# Help with backpropagation equations for a simple neural network with Sigmoid activation

I'm trying to create a simple neural network with 2 input neurons, 1 hidden layer with 3 neurons and an output layer with single neuron and to train it for XOR problem. As per my understanding of neural nets, I'm planning to have in each neuron a weighted linear function of inputs and a Sigmoid activation function. So for example, the first input neuron with input x will compute c=ax+b, a being a parameter and b being its bias. Then it will feed c to Sigmoid function to compute z=1/(1+exp(-c)) which will be its output. Please correct me if I'm wrong in any of this.

Now, I'm trying to follow this article to create back-propagation differential equations. It says that dc = z * (1-z) * dz where dz is the gradient of the green edge and then da = x * dc where da is the gradient computed in this iteration of backpropagation.

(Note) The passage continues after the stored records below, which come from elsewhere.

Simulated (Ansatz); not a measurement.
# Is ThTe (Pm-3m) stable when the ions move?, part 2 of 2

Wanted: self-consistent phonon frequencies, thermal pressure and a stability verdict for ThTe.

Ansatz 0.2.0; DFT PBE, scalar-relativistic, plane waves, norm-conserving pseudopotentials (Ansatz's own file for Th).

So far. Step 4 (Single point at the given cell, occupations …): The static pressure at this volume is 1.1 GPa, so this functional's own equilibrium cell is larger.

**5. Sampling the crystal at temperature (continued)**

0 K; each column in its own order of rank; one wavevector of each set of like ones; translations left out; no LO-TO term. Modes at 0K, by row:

My question is that there are three zs (one corresponding to each outward edge) and their value(weight) will be identical (z=1/(1+exp(-c))). And I assume, then all values and gradients in the three neurons in hidden layer will also be identical. Then what's the point of having three neurons in hidden layer? What causes the randomness which can lead to three different gradients across each of the three green edges? And if they actually are different, how can I compute dc which is simply z * (1-z) * dz but there are three zs and three dzs?